I'M ALWAYS DISTRESSED when a great director (or actor,
for that matter) loses his talent and becomes a sad, watered-down
version of himself. How can the maudlin, self-parodying Al Pacino
of half a dozen bad movies in the last few years, including the
rancid Two Bits (if you missed this one, just be glad),
have anything to do with the wonderful actor in Dog Day Afternoon?
And how could John Schlesinger, who made enduringly great films
in the '70s like Midnight Cowboy and Sunday Bloody Sunday,
be the same guy who churned out such uninspired dreck as An
Eye for An Eye and Pacific Heights in the '80s?
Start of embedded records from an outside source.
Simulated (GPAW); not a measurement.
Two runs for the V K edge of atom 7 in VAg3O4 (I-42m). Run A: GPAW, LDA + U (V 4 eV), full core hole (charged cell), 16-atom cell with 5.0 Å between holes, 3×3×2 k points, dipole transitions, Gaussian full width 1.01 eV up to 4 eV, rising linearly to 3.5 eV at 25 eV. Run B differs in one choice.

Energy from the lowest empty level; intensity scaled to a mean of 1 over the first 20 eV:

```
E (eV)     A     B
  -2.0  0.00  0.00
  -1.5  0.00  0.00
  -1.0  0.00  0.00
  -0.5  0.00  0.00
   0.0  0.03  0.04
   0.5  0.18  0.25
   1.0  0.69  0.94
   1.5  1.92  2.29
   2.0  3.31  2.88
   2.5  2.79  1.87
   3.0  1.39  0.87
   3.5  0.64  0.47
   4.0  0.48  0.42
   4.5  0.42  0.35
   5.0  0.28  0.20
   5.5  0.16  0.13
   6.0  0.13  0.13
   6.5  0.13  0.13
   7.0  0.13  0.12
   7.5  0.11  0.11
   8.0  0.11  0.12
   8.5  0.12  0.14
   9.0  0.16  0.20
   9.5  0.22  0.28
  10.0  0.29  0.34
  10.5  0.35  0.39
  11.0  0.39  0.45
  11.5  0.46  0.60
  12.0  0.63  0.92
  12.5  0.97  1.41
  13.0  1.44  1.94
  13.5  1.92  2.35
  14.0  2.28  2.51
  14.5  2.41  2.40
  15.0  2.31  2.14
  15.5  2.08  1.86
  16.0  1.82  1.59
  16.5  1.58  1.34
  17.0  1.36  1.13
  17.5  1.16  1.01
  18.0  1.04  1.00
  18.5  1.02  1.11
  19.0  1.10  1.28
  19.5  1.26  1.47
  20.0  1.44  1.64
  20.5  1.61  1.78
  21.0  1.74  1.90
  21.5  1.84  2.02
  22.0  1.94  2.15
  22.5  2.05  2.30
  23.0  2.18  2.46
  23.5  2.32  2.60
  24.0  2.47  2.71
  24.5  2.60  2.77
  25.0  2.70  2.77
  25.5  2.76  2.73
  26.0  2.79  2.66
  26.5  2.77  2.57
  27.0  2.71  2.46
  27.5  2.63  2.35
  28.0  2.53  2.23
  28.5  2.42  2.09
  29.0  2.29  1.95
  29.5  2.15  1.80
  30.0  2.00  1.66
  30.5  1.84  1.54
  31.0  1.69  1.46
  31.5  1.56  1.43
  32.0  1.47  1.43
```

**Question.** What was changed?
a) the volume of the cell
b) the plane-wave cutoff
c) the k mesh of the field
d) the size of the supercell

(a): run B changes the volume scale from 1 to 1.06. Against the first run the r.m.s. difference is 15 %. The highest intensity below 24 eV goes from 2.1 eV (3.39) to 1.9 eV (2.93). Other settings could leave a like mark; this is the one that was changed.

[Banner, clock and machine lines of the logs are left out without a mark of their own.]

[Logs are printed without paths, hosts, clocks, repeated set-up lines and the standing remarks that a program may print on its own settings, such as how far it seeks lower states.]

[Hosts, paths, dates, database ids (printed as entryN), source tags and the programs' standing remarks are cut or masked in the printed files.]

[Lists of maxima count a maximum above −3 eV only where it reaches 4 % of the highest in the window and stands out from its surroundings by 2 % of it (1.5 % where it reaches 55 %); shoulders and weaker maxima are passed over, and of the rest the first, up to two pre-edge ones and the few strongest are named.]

The question of vanishing talent in general and Schlesinger's
plummet in particular has been tormenting me for a while, which
is why I'm especially happy to report that his new film, Cold
Comfort Farm, a comedy produced for BBC-Thames TV, is simply
wonderful. The switch to comedy and a lighter touch seems to have
made all the difference for Schlesinger, and this breezy film
is a pleasure from start to finish.
Set in England in the '30s, Cold Comfort Farm is the story
of Flora Poste (Kate Beckinsale), a plucky heroine if ever there
was one. Her parents have died and she doesn't much seem to care;
rather, she decides to seize the opportunity to further her literary
aspirations. She and her cosmopolitan mentor (Absolutely Fabulous'
Joanna Lumley) decide she will go live with whatever relatives
seem the most "interesting" so that she can write about
them later. The winners are a dark, troubled clan called the Starkadders
who, as it turns out, live on the cursed acres of Cold Comfort
Farm under the shadow of some unspeakably nasty, vaguely sexual
past.
The film is based on the novel Stella Gibbons wrote in the 1930's
with the intention of poking fun at the overwrought prose of writers
like D.H. Lawrence; the film functions as a piece of modern satire
that pokes fun at the recent bumper crop of period movies--you
know, the ones with plucky heroines sweeping through the English
countryside in long skirts. Though Cold Comfort Farm is
set in the 20th century, Flora Poste has the same indomitable
spirit as those ladies in dresses, and her world is similarly
limited by her gender. (And she's an almost perfect parody of
Diana Palmer, the blandly feisty '30s heroine of The Phantom).
Flora sets about changing the farm with a mixture of wily smarts
and inherent good sense that's remarkably similar to the smug,
self-satisfied spirit of Nancy Drew.
Flora's avocation is to "make things tidy," and luckily
there couldn't be a place any dirtier than the gothic Starkadder
farm. The Starkadders are ruled by a disturbed matriarch who "saw
something nasty in the woodshed" when she was a little girl,
and controls her family through the sheer load of evil and shame
puddled in this phrase. Her daughter Judith (Eileen Atkins) is
afflicted with a similarly psychotic disposition and has pictures
of her son Seth (Rufus Sewell), whom she loves with an unmotherly
love, arranged in a shrine in her room. Seth swaggers around the
farm, striking macho poses and bedding the stray milkmaid. He
is fond of asserting that "all women want to suck the life
out of ye."
Flora will have none of this and sets her cap on arranging all
the messiness of the Starkadders into tidy piles. The clever perfection
with which she finds solutions to a litany of problems accounts
for at least half the fun of this movie. She gives a little mop
to the old farmhand who has been washing dishes for years with
a twig. (He declines to soil it, however, referring to it as "a
beautiful white rose.") She suggests to the patriarch of
the family (a depressed Ian McKellen) that perhaps he could spread
the gospel further if he had a Ford truck, and he lights out for
a better life. All the while her relatives refer to her as "Robert
Poste's child" and mumble strange portents. They're increasingly
intrigued, though, by her promise of modern life, until eventually
the decaying farm begins to take on the bright, flower-strew look
of the farmhouse in Babe.
One of the most refreshing aspects of this movie is how light
weight it is, in the best sense. John Schlesinger's films, and
movies in general, seem to have gotten into the habit of dredging
up new and escalating conflicts for their own sake. Flora Poste,
on the other hand, faces a smaller but more engaging problem:
How will she ever manage to get her bedroom curtains washed?